[<prev] [next>] [<thread-prev] [thread-next>] [day] [month] [year] [list]
Message-ID: <cd21f6a6-32a5-7d31-3bcd-4fc3f6cc0a84@linux.alibaba.com>
Date: Thu, 13 Feb 2020 16:38:01 -0800
From: Yang Shi <yang.shi@...ux.alibaba.com>
To: Hugh Dickins <hughd@...gle.com>, kirill.shutemov@...ux.intel.com
Cc: aarcange@...hat.com, akpm@...ux-foundation.org, linux-mm@...ck.org,
linux-kernel@...r.kernel.org
Subject: Re: [v2 PATCH] mm: shmem: allow split THP when truncating THP
partially
Hi Kirill,
Would you please help review this patch? I don't know why Hugh didn't
response though I pinged him twice.
Thanks,
Yang
On 2/4/20 3:27 PM, Yang Shi wrote:
>
>
> On 1/14/20 11:28 AM, Yang Shi wrote:
>>
>>
>> On 12/4/19 4:15 PM, Hugh Dickins wrote:
>>> On Wed, 4 Dec 2019, Yang Shi wrote:
>>>
>>>> Currently when truncating shmem file, if the range is partial of THP
>>>> (start or end is in the middle of THP), the pages actually will
>>>> just get
>>>> cleared rather than being freed unless the range cover the whole THP.
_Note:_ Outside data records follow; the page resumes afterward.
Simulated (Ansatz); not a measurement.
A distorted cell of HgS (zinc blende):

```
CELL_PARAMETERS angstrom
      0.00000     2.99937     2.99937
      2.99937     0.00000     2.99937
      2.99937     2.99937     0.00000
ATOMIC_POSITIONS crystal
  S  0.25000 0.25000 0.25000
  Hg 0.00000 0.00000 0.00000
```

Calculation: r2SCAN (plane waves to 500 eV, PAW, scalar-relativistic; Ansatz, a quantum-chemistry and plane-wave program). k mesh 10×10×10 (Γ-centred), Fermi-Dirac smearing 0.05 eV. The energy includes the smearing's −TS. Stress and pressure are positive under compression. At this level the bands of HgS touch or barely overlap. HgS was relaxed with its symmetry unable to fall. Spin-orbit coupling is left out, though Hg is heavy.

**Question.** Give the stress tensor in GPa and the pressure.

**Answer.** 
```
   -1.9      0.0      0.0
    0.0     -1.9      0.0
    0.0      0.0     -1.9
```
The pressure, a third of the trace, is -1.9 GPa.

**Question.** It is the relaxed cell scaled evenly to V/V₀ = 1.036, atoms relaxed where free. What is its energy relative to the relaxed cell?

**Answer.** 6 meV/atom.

>>>> Even though all the subpages are truncated (randomly or sequentially),
>>>> the THP may still be kept in page cache. This might be fine for some
>>>> usecases which prefer preserving THP.
>>>>
>>>> But, when doing balloon inflation in QEMU, QEMU actually does hole
>>>> punch
>>>> or MADV_DONTNEED in base page size granulairty if hugetlbfs is not
>>>> used.
>>>> So, when using shmem THP as memory backend QEMU inflation actually
>>>> doesn't
>>>> work as expected since it doesn't free memory. But, the inflation
>>>> usecase really needs get the memory freed. Anonymous THP will not get
>>>> freed right away too but it will be freed eventually when all
>>>> subpages are
>>>> unmapped, but shmem THP would still stay in page cache.
>>>>
>>>> Split THP right away when doing partial hole punch, and if split fails
>>>> just clear the page so that read to the hole punched area would return
>>>> zero.
>>>>
>>>> Cc: Hugh Dickins <hughd@...gle.com>
>>>> Cc: Kirill A. Shutemov <kirill.shutemov@...ux.intel.com>
>>>> Cc: Andrea Arcangeli <aarcange@...hat.com>
>>>> Signed-off-by: Yang Shi <yang.shi@...ux.alibaba.com>
>>>> ---
>>>> v2: * Adopted the comment from Kirill.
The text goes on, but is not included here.